A media team composed of one broadcaster, one videographer, and one journalist, plus myself, arrived on a Friday in early April 2005 and we’d begin our work for the next two weeks that following Monday—this gave us the weekend off. I had friends in Maui, so when they learned I’d have that weekend free, they arranged for me to fly the short hop from Honolulu to Maui and back. It was then, 22 years ago, that I’d fall in love with the island of Maui and what it has to offer, though I never thought then that I’d be back for over a decade now to photograph beautiful models.
These return trips to Maui started with my second trip in Jan. 2006 to scout locations in Hana, Lahaina, Kaanapali, Wailea, Kapalua, and Kihei areas to photograph beautiful models for future photography workshops. In Hana I’d eventually find a perfect secluded location, a private 18-acre farm normally used as a nudist retreat. It ran on solar power with Gilligan Island styled huts and “open-space” toilets that literally faced the jungle; there were no privacy walls. Seriously, just you, the colorful foliage, the birds and the mosquitoes when you did your business.
But these huts were gorgeous along with the owner’s plantation style house, it was perfect for our photography workshop attendee photographers and models—so I entered into a contract with the owner to secure the location for later that year with hopes for continued rentals for future photography workshops.

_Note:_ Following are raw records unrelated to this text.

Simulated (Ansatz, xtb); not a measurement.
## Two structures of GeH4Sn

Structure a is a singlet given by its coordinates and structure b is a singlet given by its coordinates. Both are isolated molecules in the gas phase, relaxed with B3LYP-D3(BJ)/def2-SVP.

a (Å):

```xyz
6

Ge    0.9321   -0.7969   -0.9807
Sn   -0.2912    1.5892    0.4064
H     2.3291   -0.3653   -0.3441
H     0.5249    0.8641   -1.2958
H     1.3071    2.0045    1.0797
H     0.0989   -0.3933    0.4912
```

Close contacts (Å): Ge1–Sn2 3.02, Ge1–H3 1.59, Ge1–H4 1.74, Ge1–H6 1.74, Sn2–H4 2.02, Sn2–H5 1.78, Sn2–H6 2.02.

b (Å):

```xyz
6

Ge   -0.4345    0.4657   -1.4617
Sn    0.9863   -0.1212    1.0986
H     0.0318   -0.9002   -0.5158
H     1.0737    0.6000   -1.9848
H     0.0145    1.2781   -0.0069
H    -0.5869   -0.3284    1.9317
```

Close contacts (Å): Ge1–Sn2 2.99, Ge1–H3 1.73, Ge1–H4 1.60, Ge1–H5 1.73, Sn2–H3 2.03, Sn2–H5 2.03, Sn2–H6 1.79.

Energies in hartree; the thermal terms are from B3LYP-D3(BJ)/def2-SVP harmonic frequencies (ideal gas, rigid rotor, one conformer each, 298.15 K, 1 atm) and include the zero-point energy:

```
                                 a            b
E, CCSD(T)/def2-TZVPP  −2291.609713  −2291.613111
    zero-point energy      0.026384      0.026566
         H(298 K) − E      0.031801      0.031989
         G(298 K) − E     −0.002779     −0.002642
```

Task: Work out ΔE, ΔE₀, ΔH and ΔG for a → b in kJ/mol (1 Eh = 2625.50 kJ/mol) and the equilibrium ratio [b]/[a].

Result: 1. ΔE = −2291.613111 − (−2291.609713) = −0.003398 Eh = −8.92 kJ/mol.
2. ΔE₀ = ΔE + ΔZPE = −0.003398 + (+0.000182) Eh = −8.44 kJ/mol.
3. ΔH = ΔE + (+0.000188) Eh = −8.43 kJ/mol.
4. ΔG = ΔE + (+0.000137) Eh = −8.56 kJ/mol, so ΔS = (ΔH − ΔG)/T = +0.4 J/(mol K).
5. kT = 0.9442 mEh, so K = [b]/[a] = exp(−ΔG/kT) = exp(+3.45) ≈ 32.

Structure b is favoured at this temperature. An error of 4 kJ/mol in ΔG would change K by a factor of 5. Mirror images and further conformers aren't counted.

This naturist retreat was directly across the Waiʻānapanapa State Park in Hana, a park known for the famous Black Sand Beach, amongst tide pools, lava tubes, seabird colonies, blowholes, freshwater caves, and a natural stone arch. It was a perfect location in Hana and I was excited that I could hold many future photography workshops based out of this location—that excitement ended upon arrival on the first day of that first photography workshop in Maui, 2006.
That day, I would eventually drive the 54-mile road to Hana three times going, and two times back as I shuttled people from the airport at Kahului to Hana, yes, that included the 620 curves you have to steer each way, times five. By the end of the day I felt like I had no shoulders left. Sore shoulders were an understatement. But nothing was worse than my arrival on that first leg when the owner of the property told me that after my photography workshop ended the new owner would take over the property—she had sold the property to the most famous glamour photographer on the planet, David LaChapelle.
The talented and world-renowned fine art, fashion, and commercial photographer David LaChapelle had the property under contract and he would complete the purchase for $1.5 million after my departure. David would then upgrade the property the next two years to his tastes and has since hosted many guests there including Lady Gaga.
While I can only imagine what LaChapelle’s property looks like now, the road to Hana hasn’t changed much and so when I was approached for a photography assignment in Maui this past April, I decided we’d make the trek again to Hana, stopping along the way to photograph its beauty.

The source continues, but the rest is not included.